"Things will never be the same again" says Nick Robinson. "Don't believe a word of it" says John Rentoul. Who is right, and what are the implications of this week's banking rescue for Gordon Brown? Here's today's Journal column.
Politics is full of historical ironies – but ironies don’t come much bigger than what the Labour government has been forced to do to the British banking system over the past seven days.
Fourteen years ago, Tony Blair stood up at the Labour conference and pledged to scrap the infamous Clause Four of the party’s constitution and its commitment to “common ownership of the means of production, distribution and exchange.”
“Common ownership of the means of exchange” was in fact just a fancy way of saying “nationalisation of the banks” even though this had long ceased to be a realistic policy goal.

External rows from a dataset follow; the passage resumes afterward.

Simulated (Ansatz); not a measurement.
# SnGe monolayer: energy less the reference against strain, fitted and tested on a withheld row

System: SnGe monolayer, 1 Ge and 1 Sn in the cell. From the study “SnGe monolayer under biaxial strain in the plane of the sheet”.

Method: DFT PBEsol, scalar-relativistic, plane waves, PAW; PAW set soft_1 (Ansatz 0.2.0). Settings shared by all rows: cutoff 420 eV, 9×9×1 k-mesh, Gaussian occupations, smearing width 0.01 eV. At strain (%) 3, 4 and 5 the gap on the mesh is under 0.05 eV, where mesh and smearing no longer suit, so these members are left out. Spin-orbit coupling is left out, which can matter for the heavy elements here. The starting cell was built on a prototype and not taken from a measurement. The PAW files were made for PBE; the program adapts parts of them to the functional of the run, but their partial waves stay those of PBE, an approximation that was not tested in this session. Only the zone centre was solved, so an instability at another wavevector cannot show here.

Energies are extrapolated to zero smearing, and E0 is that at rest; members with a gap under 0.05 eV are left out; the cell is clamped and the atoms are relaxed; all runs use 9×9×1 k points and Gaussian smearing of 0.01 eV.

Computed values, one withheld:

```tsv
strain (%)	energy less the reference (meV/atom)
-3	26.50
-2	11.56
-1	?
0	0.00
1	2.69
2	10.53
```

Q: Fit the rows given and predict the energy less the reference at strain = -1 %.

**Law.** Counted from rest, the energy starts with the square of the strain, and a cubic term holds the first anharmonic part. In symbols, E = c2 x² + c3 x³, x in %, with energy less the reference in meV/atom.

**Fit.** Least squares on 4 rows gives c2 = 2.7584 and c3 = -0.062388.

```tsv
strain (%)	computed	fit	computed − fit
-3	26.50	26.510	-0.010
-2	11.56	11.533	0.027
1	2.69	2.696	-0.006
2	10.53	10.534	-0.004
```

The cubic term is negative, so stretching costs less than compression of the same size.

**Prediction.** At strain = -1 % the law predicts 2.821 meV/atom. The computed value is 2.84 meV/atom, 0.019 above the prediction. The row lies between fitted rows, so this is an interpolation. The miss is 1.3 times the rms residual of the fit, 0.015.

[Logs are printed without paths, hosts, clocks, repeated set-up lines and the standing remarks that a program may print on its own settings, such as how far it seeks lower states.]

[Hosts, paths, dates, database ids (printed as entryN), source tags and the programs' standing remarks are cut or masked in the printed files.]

Nevertheless, to Mr Blair and Gordon Brown, it was a meaningless shibboleth which only served to alienate floating voters, and as such it had to go.
Those with even longer memories may recall another little gem from Labour’s historical archive which first saw the light of day in the year Messrs Blair and Brown were both first elected to Parliament.
It consisted of a wish-list of improbable promises which included tighter government control over bank lending, creation of a publicly-owned investment bank, and a securities commission to regulate the City.
“We expect the major clearing banks to co operate with us fully on these reforms, in the national interest. However, should they fail to do so, we shall stand ready to take one or more of them into public ownership,” the document concluded.
It was of course Labour’s 1983 election manifesto – long-derided by those of a New Labour persuasion as “the longest suicide note in history.”
The main author of that document Michael Foot – still going strong at 95 – might have permitted himself a wry old smile this week.
The party he once led has spent a total of £500bn propping up the UK banking system, and that’s not including the £119bn already spent on rescuing Northern Rock and £14bn on Bradford and Bingley.
As a result of the deal the government now owns preference shares in eight leading financial institutions - Abbey, Barclays, HBOS, HSBC, Lloyds TSB, Nationwide Building Society, Royal Bank of Scotland and Standard Chartered.
Add to that Northern Rock and Bradford and Bingley and that’s ten major banks that are either wholly or part-owned by the taxpayer.
I will leave the economic analysis of whether this mother of all gambles is likely to pay off to the likes of BBC business editor Robert Peston, who has been transformed into an unlikely TV celebrity by the crisis.
I remember “Pesto” from my Lobby days when as FT political editor he was regularly the butt of No 10 press secretary Alastair Campbell’s mockery. I wonder who is laughing now.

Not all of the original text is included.